While President Trump’s bombastic and alliterative threats against North Korea appear to be credibility-free bloviating, and North Korea’s are specific enough to be worrying even if doubt remains about their capability, there’s one player in this escalating exchange of warnings who seems to really understand how its done.
That would be China.
The marker was laid down in an editorial published yesterday in China’s state-run newspaper the Global Times:
[I]f North Korea launches missiles that threaten US soil first and the US retaliates, China will stay neutral. If the US and South Korea carry out strikes and try to overthrow the North Korean regime and change the political pattern of the Korean Peninsula, China will prevent them from doing so.
I will admit answering with decided skepticism when others have asked me whether I think China would enter a new Korean War on the side of Pyongyang. But as in so much of international affairs, context and circumstance matter.
As much as China might want to shake up the East Asian regional order to tilt the balance away from the United States and more in its favor, when it comes to the Korean Peninsula, China is a decidedly status quo power.

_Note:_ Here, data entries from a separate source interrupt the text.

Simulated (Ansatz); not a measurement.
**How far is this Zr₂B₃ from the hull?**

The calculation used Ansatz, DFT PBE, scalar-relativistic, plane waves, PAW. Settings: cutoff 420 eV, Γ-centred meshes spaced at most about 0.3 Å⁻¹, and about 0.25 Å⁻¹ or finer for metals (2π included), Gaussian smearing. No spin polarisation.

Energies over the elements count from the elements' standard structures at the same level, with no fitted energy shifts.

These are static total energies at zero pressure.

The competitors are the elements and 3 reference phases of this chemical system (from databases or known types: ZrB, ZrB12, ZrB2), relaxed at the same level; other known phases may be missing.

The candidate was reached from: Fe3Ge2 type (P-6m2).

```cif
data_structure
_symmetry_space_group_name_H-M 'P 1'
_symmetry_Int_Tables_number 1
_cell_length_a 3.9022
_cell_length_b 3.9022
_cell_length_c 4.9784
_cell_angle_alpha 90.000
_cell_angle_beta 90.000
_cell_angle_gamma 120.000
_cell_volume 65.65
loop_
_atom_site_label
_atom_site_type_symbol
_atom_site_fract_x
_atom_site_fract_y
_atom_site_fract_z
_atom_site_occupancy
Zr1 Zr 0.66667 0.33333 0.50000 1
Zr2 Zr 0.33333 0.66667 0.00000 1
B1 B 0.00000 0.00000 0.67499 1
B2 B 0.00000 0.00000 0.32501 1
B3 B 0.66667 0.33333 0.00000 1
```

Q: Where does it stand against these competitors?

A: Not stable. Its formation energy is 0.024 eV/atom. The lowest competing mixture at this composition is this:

As national security analyst John Schindler reminds us in his latest column at the Observer:
Beijing regards Pyongyang as a troublesome client whose antics cause annoyances and worse. However, for Beijing, the continuing existence of North Korea—as long as they don’t cause an atomic holocaust in Northeast Asia—is better than all the other options. A bumptious client state across the Yalu river beats having a united Republic of Korea, a close U.S. ally, on China’s border.
Hence the very clear warning issued to both Donald Trump and Kim Jong-Un.
Kim is on notice that if he starts something he’s on his own. China will not have his back. And Trump is on notice that China will go to war, just like it did in 1950, to ensure the survival of its client if the US makes the first move unprovoked.
The threats are in. I know which one I believe.